I meant to write this some days ago, but I am discovering that work is eating the hours as never before. It’s not only when you are having fun that time flies…
But last Sunday afternoon was perfect for late March. I spent the best of it at The White Lion in Fobbing, drinking jars of ale with my cousin and enjoying bright sunshine, being the only two sitting out in the garden. There was something timeless about enjoying a beer, surrounded by violets, the stone tower of the church behind us and it was impossible not to feel the history.
We were joined on the bench by a craggy wildfowler and the conversation turned to trees and birds, the durability of fence posts hewn from different hard woods and a reassuringly rural challenge to burn chestnut without it spitting (apparently if it is seasoned after a natural dead fall it doesn’t – in any other circumstances it does). So very good to be reminded that there are still folk around who really do understand the way in which our lives are bound up with the countryside – and not in a soppy, sentimental way, but one that recognises the co-dependence of different habitats. It’s not many afternoons that I get to discuss the impact of plastic fascia boards on the nesting potential of houses and their contribution to declining garden bird populations. We left giving merry assurances to investigate the re-siting of owl boxes.

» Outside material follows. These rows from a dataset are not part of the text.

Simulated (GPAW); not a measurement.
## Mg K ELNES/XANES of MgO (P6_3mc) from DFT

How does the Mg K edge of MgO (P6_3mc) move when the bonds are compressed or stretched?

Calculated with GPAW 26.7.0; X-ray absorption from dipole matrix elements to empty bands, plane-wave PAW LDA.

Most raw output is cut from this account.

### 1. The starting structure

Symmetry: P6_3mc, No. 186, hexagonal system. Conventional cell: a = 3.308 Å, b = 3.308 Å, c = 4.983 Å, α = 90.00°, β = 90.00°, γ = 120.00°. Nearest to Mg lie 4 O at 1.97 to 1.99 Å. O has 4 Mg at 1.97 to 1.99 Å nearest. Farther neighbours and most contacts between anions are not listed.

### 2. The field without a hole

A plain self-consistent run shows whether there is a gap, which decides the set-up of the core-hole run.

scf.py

I then went to his parents to collect a book by local historian Randal Bingley. In return for ten pounds I received a copy of Behold The Painful Plough, Country Life in West Tilbury, Essex 1700-1850. (For those interested in obtaining a copy, drop me an email or contact Thurrock Museum Services who singularly fail to promote this brilliant book – which they publish: ISBN 0-9506141-8-1.) I was gobsmacked to arrive and find Randal Bingley there, drinking tea at a picnic bench under an apple tree, and talking about political anscestry with my uncle. We joined them and spent a pleasant hour discussing the value of the written record, the folly of reliance on digital information, East Tilbury’s Bata shoe factory and Sir Peter Scott on Nature Parliament, part of Children’s Hour.
It was wonderful and random.
As life should be.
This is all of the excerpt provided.